TEMPLES OF SALSETTE.

The excavations of the island of Salsette, also contiguous to Bombay, are hewn in the central mountains. The great temple is excavated at some distance from the summit of a steep mountain, in a commanding situation. This stupendous work is upward of ninety feet long, thirty-eight wide, and of a proportionate hight, hewn out of the solid rock, and forming an oblong square, with a fluted concave roof. The area is divided into three aisles by regular colonnades, similar to the ancient basilic, a pile of building twice as long as it was wide, and one of the extremities of which terminated in a hemicycle, two rows of columns forming a spacious area in the center, and leaving a narrow walk between the columns and the wall. In these basilici the Roman emperors of the east frequently administered justice. This magnificent excavation at Salsette appears to be on the same plan, although, doubtless, intended for a place of worship. Toward the termination of the temple, fronting the entrance, is a circular pile of solid rock, nineteen feet high, and forty-eight in circumference, most probably a representation of the lingam, the symbol already alluded to in the description of the temples of Elephanta. In this temple there are not any images, nor any kind of sculpture, except on the capitals of the pillars, which are in general finished in a very masterly style, and are little impaired by time. Several have been left in an unfinished state; and on the summit of others is something like a bell, between elephants, horses, lions, and animals of different kinds.
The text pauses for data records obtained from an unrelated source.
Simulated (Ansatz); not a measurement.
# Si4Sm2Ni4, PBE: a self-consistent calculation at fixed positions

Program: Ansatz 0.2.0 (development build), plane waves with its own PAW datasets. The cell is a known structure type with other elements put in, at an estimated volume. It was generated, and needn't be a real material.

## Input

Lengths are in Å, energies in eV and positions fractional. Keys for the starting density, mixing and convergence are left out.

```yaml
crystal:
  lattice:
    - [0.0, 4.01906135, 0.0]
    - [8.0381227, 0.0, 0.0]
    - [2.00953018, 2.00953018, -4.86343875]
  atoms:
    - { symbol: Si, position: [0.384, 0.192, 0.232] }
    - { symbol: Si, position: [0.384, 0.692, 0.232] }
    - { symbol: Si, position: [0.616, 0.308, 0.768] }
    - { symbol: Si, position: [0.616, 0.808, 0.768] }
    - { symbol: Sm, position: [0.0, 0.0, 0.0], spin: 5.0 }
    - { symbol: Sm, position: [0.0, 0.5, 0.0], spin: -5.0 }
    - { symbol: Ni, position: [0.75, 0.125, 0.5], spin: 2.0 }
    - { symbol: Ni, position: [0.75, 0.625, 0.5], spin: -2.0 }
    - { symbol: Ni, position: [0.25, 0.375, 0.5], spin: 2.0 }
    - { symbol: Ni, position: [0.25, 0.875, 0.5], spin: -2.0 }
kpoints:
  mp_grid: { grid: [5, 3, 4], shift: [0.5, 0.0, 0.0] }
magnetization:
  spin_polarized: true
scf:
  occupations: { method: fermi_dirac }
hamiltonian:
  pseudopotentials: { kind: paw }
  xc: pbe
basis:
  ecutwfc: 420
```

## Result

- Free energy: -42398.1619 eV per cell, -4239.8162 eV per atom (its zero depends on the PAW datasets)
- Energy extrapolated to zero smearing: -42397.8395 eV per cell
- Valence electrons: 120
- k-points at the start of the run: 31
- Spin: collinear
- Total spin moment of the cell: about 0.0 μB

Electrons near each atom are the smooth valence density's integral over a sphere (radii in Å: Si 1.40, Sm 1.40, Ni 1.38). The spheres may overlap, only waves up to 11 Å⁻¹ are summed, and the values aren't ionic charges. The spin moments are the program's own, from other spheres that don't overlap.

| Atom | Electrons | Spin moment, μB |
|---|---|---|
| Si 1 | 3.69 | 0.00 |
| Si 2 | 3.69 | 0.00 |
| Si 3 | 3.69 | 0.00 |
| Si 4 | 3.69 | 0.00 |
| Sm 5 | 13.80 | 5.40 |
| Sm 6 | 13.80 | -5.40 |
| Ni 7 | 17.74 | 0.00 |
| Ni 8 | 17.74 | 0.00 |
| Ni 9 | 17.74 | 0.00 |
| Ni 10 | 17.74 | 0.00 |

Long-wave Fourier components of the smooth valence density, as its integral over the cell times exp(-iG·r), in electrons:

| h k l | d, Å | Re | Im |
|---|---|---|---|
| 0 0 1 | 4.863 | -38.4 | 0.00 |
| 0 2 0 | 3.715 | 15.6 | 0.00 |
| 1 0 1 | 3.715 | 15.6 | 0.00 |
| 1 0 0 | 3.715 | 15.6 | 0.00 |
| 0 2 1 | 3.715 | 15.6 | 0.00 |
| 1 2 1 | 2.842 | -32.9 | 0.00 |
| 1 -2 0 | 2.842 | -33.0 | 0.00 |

The lofty pillars and concave roof of the principal temple at Salsette present a much grander appearance than the largest excavation at the Elephanta, although that is much richer in statues and bass-reliefs. The portico at Salsette, of the same hight and breadth as the temple, is richly decorated: on each side a large niche contains a colossal statue, well executed; and facing the entrance are small single figures, with groups in various attitudes, all of them in good preservation. The outer front of the portico, and the area before it, corresponding in grandeur with the interior, are now injured by time, and the moldering sculpture intermingled with a variety of rock-plants. On the square pillars at the entrance are long inscriptions, the characters of which are obsolete, and which modern ingenuity has not as yet succeeded in deciphering. Further up the mountain, a flight of steps, hewn in the rock, and continued to the summit, leads, by various intricate paths, to smaller excavations, most of which consist of two rooms, a portico and benches, cut in the rock. To each is annexed a cistern of about three cubic feet, also hewn in the rock, for the preservation of rain-water. Some of these excavations are larger and better finished than others; and a few, although inferior in size and decoration, in their general effect resemble the principal temple.

The whole appearance of this excavated mountain indicates it to have had a city hewn in its rocky sides, capable of containing many thousand inhabitants. The largest temple was, doubtless, their principal place of worship; and the smaller, on the same plan, inferior ones. The rest were appropriated as dwellings for the inhabitants, differing in size and accommodation according to their respective ranks in society; or, as it is still more probable, these habitations were the abode of religious Bramins, and of their pupils, when India was the nursery of art and science, and the nations of Europe were involved in ignorance and barbarism.